A lot of people have the technical elements, but they are, quite frankly, boring because they don’t have the artistry that they need to express themselves.
Ballet is an outlet to express myself. It’s mentally intriguing because I have to figure out how my anatomy moves in time, space, and music. It’s always a challenge because the work elements dancers perform under are never the same day to day. That keeps me literally on my toes.
It’s a different kind of world. I can escape from reality and be creative and artistic. Dance is more what everyone tries to make the real world like.
It’s kind of like being a professional football player. It’s a lot of pounding, and dancers typically will work through injuries that athletes would take time off for.
Great dance can happen anywhere. Colleen Kelly Denisco (director of Carlisle Ballet) is extremely successful, but it took people a number of years to wake up to the fact that she’s in Carlisle, Penn. Now it’s one of the main training centers. If it can happen in Carlisle, Penn., it can happen in Evansville.

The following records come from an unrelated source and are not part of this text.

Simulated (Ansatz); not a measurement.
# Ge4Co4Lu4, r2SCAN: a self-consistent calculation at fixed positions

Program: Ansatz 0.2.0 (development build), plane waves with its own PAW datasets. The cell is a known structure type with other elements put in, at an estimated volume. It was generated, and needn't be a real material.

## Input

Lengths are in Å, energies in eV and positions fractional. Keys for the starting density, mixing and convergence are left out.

A lot of companies are really white. It’s sad. That needs to stop because (minority dancers) are just as talented and capable. I’ve seen too many dancers in my career cast aside because they happen to be of a certain ethnicity. Because I had a maiden name of Stickelman, I’ve actually had people ask me to change my name for a short period of time because they thought it was too Jewish-sounding. I’ve been through that. To me, talent doesn’t have a color.